During an interview some years ago, Frank O. Gehry pulled out his pen and sketched on the only paper available—a napkin. He doodled his latest iteration of an addition to the Corcoran Gallery of Art. On the back, he drew the outline of a rare failure, an Alessi teakettle, whose fish-shaped handle had been no match for Michael Graves's iconic bird whistle. Over time, fortunes were reversed: The Corcoran canceled Gehry's waves, while Alessi revived the kettle. Such flukes of design history are preserved on my wrinkled napkin, under the scrawled signature “FOG.”
I was reminded of the napkin when the Washington Architectural Foundation issued a call for napkin sketches to be auctioned this month to fund its Washington, D.C.–based Architecture in the Schools program. Napkins and Sharpie pens were sent to an international roster. Returns included a sketch by Cesar Pelli of a Tulsa, Okla., arena, and a corner concept identified simply as “X” by Helmut Jahn.
Beyond the worthy cause, napkin art may be serious business. Not only do these humble drawings bear witness to the spontaneity of creation, David Jameson, director of ArchiTech gallery in Chicago, believes they are to buildings as Rodin's drawings were to his sculptures. “How else can one explore the mind of Gehry than to see how he boils down an idea of how a building should ‘feel' with only a couple of strokes?” he asks.
Jameson prefers “the earliest examples of a designer's ideas”—say, Daniel Libeskind's original concept for the Michael Lee-Chin Crystal at Toronto's Royal Ontario Museum, which the architect is said to have sketched on a napkin at a 2001 wedding reception. Or look for value in “the most elemental story of a structure in the least number of lines.”
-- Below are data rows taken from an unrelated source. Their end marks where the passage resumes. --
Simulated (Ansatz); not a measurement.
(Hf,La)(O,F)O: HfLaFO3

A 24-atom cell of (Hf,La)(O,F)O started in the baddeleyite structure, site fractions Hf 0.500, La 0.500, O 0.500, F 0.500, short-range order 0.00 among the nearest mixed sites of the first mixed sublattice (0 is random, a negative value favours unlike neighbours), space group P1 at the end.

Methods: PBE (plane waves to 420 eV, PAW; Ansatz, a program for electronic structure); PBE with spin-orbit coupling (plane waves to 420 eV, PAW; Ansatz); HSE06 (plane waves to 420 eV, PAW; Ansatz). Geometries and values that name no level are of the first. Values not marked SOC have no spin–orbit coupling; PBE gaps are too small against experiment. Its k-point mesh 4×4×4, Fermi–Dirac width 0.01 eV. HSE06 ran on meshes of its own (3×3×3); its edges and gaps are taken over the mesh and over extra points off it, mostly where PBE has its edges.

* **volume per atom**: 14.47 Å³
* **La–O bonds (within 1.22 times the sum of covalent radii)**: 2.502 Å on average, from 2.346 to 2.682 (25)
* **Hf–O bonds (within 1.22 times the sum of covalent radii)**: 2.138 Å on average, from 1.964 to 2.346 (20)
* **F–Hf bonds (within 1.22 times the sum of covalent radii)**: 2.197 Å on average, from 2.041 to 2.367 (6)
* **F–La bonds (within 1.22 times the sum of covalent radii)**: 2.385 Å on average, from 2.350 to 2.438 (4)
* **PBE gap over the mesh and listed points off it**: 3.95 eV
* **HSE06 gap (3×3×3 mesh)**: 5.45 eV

Jameson appraised my napkin sight unseen, and knowing it's not for sale. “My guess is that Gehry's napkin could be valued at anywhere from $1,000 to $5,000,” he said. Matted and placed in an expensive titanium frame, he figured it could go “for at least $10,000, if my client requests are to be believed.” At auction, he said, there's always the chance that “some bejeweled and tuxedoed couple could stand up in that crowd and yell ‘$50,000' if it would get their mugs in the society pages.”
I countered that it didn't capture a “Eureka!” moment, like Libeskind's crystal palace. But Jameson replied, “Gehry is more famous and probably more long-lasting than Libeskind.” And besides, he said, “The Corcoran project looks to have been a far better design.”
Bottom line: Bid early and often for charity, and always carry a Sharpie.